I have a bit of a weird issue trying to read out regions from a tabix file via pysam.
For various reasons, I am using Python 2.7.16:
$ python
Python 2.7.16 |Anaconda, Inc.| (default, Mar 14 2019, 21:00:58)
[GCC 7.3.0] on linux2
Type "help", "copyright", "credits" or "license" for more information.
I am using cython
0.24.1 and pysam
0.12.0:
$ pip install cython==0.24.1
$ pip install pysam==0.12.0
Here is my test script:
import sys
import pysam
fn="/net/seq/data/projects/genotyping/merged-donor-alignments/insights-100-donors-2019-03-19/data/Allcells_10729/DNase/footprints/interval.all.bedgraph.gz"
handle = pysam.TabixFile(fn)
for r in handle.fetch("chr1", 100000, 150000, parser=pysam.asTuple()):
sys.stderr.write("{}\n".format(r))
break
So far, so good:
$ python pysam-test-specificRange.py
chr1 137844 137845 0.0000 0.0000 0.2541 -0.0000 1.0000
Next, I change the handle's fetch
call, removing the range of interest:
for r in handle.fetch(parser=pysam.asTuple()):
sys.stderr.write("{}\n".format(r))
break
I get a ValueError
exception:
$ python pysam-test-allRegions.py
Traceback (most recent call last):
File "<stdin>", line 1, in <module>
File "pysam/libctabix.pyx", line 489, in pysam.libctabix.TabixFile.fetch
ValueError: could not create iterator, possible tabix version mismatch
I don't understand why there is a possible tabix version mismatch, as I can recover intervals if I specify the range manually.
Am I not using fetch
correctly, or is there some other issue in using the parser?

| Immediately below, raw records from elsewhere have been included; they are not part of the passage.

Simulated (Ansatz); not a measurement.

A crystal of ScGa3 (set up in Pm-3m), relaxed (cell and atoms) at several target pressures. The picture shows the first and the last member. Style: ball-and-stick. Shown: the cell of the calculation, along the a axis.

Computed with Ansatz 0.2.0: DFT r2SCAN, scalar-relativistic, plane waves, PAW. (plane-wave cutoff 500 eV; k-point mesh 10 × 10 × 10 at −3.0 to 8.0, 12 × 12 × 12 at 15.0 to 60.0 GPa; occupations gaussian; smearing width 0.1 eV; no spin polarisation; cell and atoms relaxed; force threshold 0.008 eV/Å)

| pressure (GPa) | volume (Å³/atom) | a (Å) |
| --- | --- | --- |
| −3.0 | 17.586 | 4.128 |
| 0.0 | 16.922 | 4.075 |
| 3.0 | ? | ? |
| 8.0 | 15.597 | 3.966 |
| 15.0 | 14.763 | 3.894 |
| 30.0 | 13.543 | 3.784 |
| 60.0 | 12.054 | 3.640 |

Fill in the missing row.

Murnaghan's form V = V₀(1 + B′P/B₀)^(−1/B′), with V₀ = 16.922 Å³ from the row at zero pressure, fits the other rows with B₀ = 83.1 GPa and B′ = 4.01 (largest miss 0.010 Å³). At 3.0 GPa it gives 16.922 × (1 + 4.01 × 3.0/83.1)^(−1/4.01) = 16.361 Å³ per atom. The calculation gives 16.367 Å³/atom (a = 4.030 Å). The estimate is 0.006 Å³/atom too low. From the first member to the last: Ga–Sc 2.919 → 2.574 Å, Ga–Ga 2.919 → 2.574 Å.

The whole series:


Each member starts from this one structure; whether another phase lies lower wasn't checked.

I don't know. Is there a way to query an archive to get the version used to make it? I tried digging into the tabix header specification but didn't see any version key I could extract. I will probably try recompressing/reindexing the test archive.
Recompressing and reindexing with htslib v1.7 seemed to work better with pysam. Much obliged for the code pointer.